Abstract-expressionist painting has miraculously held on despite the onslaught in the last decade of "new media," a field that includes installation, performance, video and digital. These forms were supposed to make painting look out of date, but, as Wet Paint proves, that's not what happened. The exhibit, which is open through April 10, showcases three artists covering new ground by riffing on classic ideas. And that's a national trend, as the show also proves, because the three artists live in different big cities across the country: Jeffrey Keith is from Denver, John Himmelfarb comes from Chicago, and Michael Rubin hails from New York.
The Denver Art Museum pays a lot of attention to artists from the turn of the last century because they're a popular group guaranteed to bring in big crowds of viewers. The lineup of traveling solos that have stopped by the DAM in recent years includes Toulouse-Lautrec, Matisse, Bonnard, Homer and, last summer, John Singer Sargent. The Andy Warhol of his time, Sargent was a gay dandy reveling in the chic world of the rich, but the paintings in Sargent and Italy concern only his love for Italy, where he often vacationed and, interestingly enough, was born.

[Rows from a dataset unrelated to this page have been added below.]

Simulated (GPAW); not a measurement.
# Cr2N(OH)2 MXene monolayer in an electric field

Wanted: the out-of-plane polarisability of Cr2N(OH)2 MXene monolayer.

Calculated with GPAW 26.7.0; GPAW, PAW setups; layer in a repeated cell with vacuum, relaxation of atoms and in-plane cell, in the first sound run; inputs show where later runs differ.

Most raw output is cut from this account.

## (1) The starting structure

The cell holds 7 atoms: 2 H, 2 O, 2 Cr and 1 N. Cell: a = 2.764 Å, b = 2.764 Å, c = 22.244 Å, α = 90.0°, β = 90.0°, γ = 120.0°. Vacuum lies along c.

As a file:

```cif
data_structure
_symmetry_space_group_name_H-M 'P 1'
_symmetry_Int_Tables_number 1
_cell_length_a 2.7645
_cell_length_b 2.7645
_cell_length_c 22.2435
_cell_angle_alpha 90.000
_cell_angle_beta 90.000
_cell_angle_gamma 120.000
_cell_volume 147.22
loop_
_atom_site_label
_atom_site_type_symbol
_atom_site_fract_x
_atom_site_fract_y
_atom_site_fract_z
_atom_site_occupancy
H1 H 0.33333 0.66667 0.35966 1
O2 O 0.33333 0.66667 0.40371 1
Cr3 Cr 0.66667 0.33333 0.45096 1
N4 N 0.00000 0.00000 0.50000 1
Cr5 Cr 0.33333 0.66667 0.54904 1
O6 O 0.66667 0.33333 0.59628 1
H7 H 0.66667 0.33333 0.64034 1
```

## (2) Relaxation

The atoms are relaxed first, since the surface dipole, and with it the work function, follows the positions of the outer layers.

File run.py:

Denver's Museum of Contemporary Art has been dealing with its space crunch in a couple of ways: planning a new building and sponsoring off-site exhibits. One of the latter was middle ground: Stephen Batura, a breathtaking display of the Denver artist's signature representational paintings. Done in casein and acrylic, the mostly monumental pieces are based on photos from the late nineteenth century that Batura found in the Denver Public Library. This show's only shortcoming was being installed in the hard-to-find Walnut Foundry.
The wonderful Andrea Modica: Photographs at Sandy Carson Gallery last winter provided an in-depth look at the work of the internationally known photographer, who lives in Manitou Springs. In her poetic photos, Modica explores the relationship between truth and fiction by using posed and documentary shots, which she takes with a large-format camera over a long period of time. The show included some classic images from her famous series of a farm family in upstate New York, as well as some of her newest ones, which were taken in southern Colorado last year. Modica's subjects may be mundane, but her takes on them are absolutely not.
Last summer, ILK@Pirate saw some difficult days during which the gallery was not only closed, but boarded up! So the first show after this hiatus, Jason Patz: Self Series, couldn't just be good; it had to be great. Happily, it was. The twenty-something Patz displayed his disarmingly simple self-portraits in gorgeous color enlargements, which he posed for by holding his camera at arm's length from his own face. Even though the photos were staged, they somehow looked candid, a conceptual juxtaposition that's very cutting-edge. This compelling Patz solo was just the shot in the arm ILK needed to make a welcome comeback.
The earliest examples of modern art done in our region are frontier photographs from the nineteenth century. Some of the finest examples of these images from local public and private collections were brought together at the Colorado Springs Fine Arts Center last winter for the stunning exhibit A Moment in Time: Photographs of the Early American West. The photos that former CSFAC director David Turner selected were wonderful, but what was really remarkable was that many of them could have been taken only yesterday except that the vistas shown were still pristine.
The magnificent Reflections in Black: Smithsonian African-American Photography featured major works by contemporary black photographers who have been active during the past 25 years. The impressive traveling exhibit, which alighted briefly at Metro State's Center for the Visual Arts this past winter, included images by many of the most-talked-about photographers around, such as Carrie Mae Weems, Renee Cox and the Harris brothers, Thomas and Lyle. Organized by Deborah Willis for the Anacostia Museum and Center for African-American History and Culture, the CVA show was one of the art world's best bets last year.
The topic of water was on everyone's minds last summer, and artists were no exception, as demonstrated by Studio Aiello's over-the-top doris laughton: theSplatphenomenon2003. In it, Laughton used the shape a drop of water makes when it hits a hard surface to inspire scores of prints, photos, sculptures and a video. Her interest in hydrostatics was very fruitful aesthetically, so nearly everything in the show was successful visually -- particularly the monumental outdoor pieces.
For the group show Balance, young sculptor David Mazza installed his fabulous pieces throughout the building as well as in the sculpture garden outside, where he put a trio of major pieces. Mazza's abstract compositions, in which both straight and curved metal bars and tubes are precariously stacked on a pyramidal base, visually express the meaning of the exhibit's title. Even though he's still wet behind the ears and not long out of college, Mazza can already be regarded as one of the most talented sculptors working in Colorado.